LITTLE ROCK, Arkansas — Near Arkansas' state Capitol, a billboard erected by opponents of a ballot measure to legalize alcohol sales statewide doesn't warn voters about potential dangers of expanded drinking. Instead, it tells them to vote to "keep tax dollars here."
The sign shows the dilemma opponents of the alcohol measure face as they near the November election: How do you win support from voters in a state where beer, wine and liquor are no longer viewed as taboo? The answer is to make the fight about the economy and local control, not one casting alcohol as the villain.
With church groups and other traditional foes of alcohol sales taking a lower-key approach, the fight against the proposed constitutional amendment to do away with the state's "dry" counties has instead fallen upon a group financed partly by liquor stores. The group is trying to connect with voters who may not have a moral objection to drinking.

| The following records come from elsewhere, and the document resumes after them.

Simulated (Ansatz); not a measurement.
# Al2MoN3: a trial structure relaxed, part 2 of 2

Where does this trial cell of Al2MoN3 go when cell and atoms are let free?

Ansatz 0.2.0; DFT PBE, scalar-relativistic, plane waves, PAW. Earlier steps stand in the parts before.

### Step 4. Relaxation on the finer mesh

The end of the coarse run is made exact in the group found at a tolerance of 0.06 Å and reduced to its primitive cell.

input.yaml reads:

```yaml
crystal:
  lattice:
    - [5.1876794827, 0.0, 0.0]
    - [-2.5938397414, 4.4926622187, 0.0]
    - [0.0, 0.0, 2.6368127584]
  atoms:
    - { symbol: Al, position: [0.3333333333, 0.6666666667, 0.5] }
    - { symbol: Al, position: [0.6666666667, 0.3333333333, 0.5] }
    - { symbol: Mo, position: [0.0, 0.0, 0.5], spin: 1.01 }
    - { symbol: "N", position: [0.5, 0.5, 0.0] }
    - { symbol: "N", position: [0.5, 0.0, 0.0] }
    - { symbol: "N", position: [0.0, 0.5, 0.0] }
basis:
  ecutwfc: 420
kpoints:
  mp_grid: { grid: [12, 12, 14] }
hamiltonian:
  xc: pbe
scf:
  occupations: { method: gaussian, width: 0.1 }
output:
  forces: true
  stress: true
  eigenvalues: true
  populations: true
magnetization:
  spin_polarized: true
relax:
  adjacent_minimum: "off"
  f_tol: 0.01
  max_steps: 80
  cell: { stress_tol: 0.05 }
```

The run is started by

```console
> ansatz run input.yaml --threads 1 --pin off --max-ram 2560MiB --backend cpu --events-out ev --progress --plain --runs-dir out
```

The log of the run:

The chairman of Citizens for Local Rights says its billboard arguing the measure will hurt wet counties is a small part of its larger case against the amendment. By making all 75 of the state's counties wet, he argues, the proposal is taking away the rights of citizens to decide whether to live in counties where alcohol sales are legal.
"This amendment really doesn't have as much to do about alcohol as it does in setting a dangerous precedent regarding local rights," said Brian Richardson, chairman of Citizens for Local Rights, the group campaigning against the measure. "That's something people are responding to passionately."
It's also something that may appeal more widely in a state where alcohol is more than widely available in half the counties. Thirty-seven of Arkansas' 75 counties are currently "dry," meaning the sale of alcoholic beverages is prohibited, except under certain laws, such as those allowing for private clubs.
While Richardson's group is readying a full-scale campaign that will include radio and television spots, he's also fighting the measure on the legal front with a lawsuit before the state Supreme Court. The lawsuit is trying to get the proposal kicked off the November ballot, arguing the state used the wrong deadline in accepting petitions.
Supporters of expanded alcohol sales say they welcome the economic argument and argue there's a danger of the group's tax argument backfiring. David Couch, head of Let Arkansas Decide, said the sign warning of a loss in tax revenue to wet counties shows dry counties what they're missing by not legalizing alcohol.
"(Liquor stores) don't want to lose their monopoly," Couch said. "All of the other counties want to be involved in the impact it will have."
The proposal also faces a more low-profile campaign from conservative Christian groups that have traditionally resisted efforts to legalize alcohol sales in dry counties. The Family Council said it will be forming a committee to oppose the measure, but doesn't plan to take the lead on the effort.
The Arkansas Faith and Ethics Council is focusing on its grassroots network among churches around the state to rally opposition to the expanded alcohol measure, said Director Larry Page. The group is also embracing the local control argument as something that will speak to a wider audience than a strictly anti-alcohol campaign.
"Our point is the argument for local control is something that could appeal to a drinker in a wet county if he just stops and thinks about it," Page said.
Couch, however, says the obstacles put up for groups trying to legalize alcohol sales in counties undermine that argument. Calling a local option election on alcohol sales requires signatures from 38 percent of a county's registered voters, a bar that makes such a vote nearly impossible, he says.
"Local option is really no option," he said.